Author Deborah Moggach talks to Saga Magazine: “When it comes to matters of the heart we’re all still 15.”
Forget The Six Million Dollar Man, bestselling author Deborah Moggach is the Hundred and Thirty Six Million Dollar Woman. Worldwide box office takings for The Best Exotic Marigold Hotel, adapted from her novel These Foolish Things, wildly surpassed expectations, making it one of the biggest hits of last year. Now her new book, Heartbreak Hotel, looks set to garner more accolades for a prolific novelist and screenwriter at the top of her game.
Just as Marigold Hotel revolved around a wonderfully original idea – the outsourcing of elderly Brits to India – so Heartbreak Hotel breaks new ground with its portrayal of people coming to terms with lost love. The story unfolds in a Welsh B&B. But this is no ordinary guesthouse; it’s a school for the broken-hearted.

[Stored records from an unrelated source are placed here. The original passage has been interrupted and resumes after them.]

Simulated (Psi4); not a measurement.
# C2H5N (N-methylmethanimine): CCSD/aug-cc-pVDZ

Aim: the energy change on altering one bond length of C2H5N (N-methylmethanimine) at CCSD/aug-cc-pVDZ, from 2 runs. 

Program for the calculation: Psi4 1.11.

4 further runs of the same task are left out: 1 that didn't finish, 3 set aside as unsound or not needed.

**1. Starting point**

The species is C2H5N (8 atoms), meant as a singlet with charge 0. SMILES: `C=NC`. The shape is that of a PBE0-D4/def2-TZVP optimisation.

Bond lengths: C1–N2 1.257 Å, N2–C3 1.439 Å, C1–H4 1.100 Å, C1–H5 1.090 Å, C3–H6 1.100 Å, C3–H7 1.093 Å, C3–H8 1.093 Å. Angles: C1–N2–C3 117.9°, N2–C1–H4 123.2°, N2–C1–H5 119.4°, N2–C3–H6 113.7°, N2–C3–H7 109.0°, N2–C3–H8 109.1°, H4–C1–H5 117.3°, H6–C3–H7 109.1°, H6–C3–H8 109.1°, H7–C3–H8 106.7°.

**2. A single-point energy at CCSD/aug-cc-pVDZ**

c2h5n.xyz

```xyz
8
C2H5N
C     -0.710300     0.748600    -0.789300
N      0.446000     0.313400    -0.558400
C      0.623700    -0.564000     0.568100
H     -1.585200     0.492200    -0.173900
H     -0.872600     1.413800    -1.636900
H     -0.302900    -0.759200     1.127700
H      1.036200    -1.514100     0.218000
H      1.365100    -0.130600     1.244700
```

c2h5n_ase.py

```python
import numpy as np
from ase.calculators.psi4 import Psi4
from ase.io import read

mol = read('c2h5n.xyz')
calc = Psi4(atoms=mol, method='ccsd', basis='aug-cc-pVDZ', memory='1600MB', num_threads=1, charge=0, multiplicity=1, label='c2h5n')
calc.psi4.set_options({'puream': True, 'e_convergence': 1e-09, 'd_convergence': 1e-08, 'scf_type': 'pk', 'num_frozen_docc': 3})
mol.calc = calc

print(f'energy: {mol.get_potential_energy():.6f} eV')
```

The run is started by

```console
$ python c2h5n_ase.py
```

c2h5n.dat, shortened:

‘Our lives are changing,’ says Deborah, lighting a roll-up and perching on the sofa in her house overlooking Hampstead Heath, North London. ‘Most people used to have one marriage that lasted for life, but nowadays we’re living much longer so we often have serial relationships. Many of us have two or three big loves during the course of a lifetime and that means more endings. The challenge – and the theme of the book – is: how do we cope with those endings?’
As with The Best Exotic Marigold Hotel, which offered a pragmatic (if delightfully romanticised) solution to the problem of retired folk eking out dwindling resources, Deborah’s new book also demonstrates a practical bent to her thinking.
‘Usually, in any relationship, one person assumes responsibility for one set of tasks – the cooking, say, or the car – while the other tackles the rest – the finances or the DIY. But when a couple splits up, or one partner dies, it can feel horribly disempowering to discover suddenly that you don’t actually know how to change a plug, or book a holiday, and that adds to the feeling of hopelessness.’
And that’s where a sojourn at Heartbreak Hotel could make all the difference. Run by retired actor Russell ‘Buffy’ Buffery, the B&B becomes an emotional pit-stop where bruised souls can swap practical skills while gathering the strength to pick themselves up, dust themselves off and start all over again. Among the ‘Courses for Divorces’ offered to male guests is thrice-divorced Buffy’s own tutorial: How to Talk to Women.
‘I think a lot of men still find it incredibly difficult to relate to women,’ says Deborah. ‘Blokes are inclined to talk about things, whereas women are much more interested in feelings. I remember a friend falling in love with a woman and whisking her off to the Black Mountains for a camping weekend (not the most romantic idea, but men can be funny that way). When he came back, all his friends were dying to know how it went and he told us at great length about how he’d slept in a wonderful triple-sewn, Arctic-weight sleeping bag, – no doubt very snug but way down the list of things any of us actually wanted to know. And that was such a male answer. No woman in the world – especially one who’s just got off with a new bloke – would tell you about the type of sleeping bag.’
It’s a typically acute observation from one of our sharpest-eyed chroniclers of the battle of the sexes, but it’s not meant as a dig at men.
‘I think it’s a ghastly time to be a man,’ says Deborah. ‘Women have become so demanding, so powerful, and often make blokes feel redundant. Men nowadays are constantly told they need to be “in touch with their female side” – gentle and considerate as well as manly and powerful. It’s almost impossible. And when they do their best to be nurturing and lovely, their wife or girlfriend rewards them by running off with the plumber or builder, someone who’s a dab hand around the house. No wonder so many men are dazed and confused.’
‘Dazed and confused’ is the perfect description of Marigold Hotel’s Douglas Ainslie, the long-suffering husband played in the film by Bill Nighy. Will we be seeing Douglas again, along with Dame Judi Dench’s merry widow, Evelyn, and Dame Maggie Smith’s waspish Muriel? There’s talk of a sequel but Deborah won’t be involved.
‘I’m all written out on that particular subject. But the film was such a success partly because it catered for a group of people often ignored by Hollywood executives. They don’t understand that there are masses of older, discerning cinema-goers who want films that speak to us about our own situation.’
Has exploring issues that crop up in later life made her think about her own ageing process? ‘Absolutely not,’ she laughs. ‘I don’t want to think about it at all. I’m 64, surrounded by people my own age, and my goodness, they moan! We’ve all got bits dropping off all over the place, but we don’t need to bang on about it all the time.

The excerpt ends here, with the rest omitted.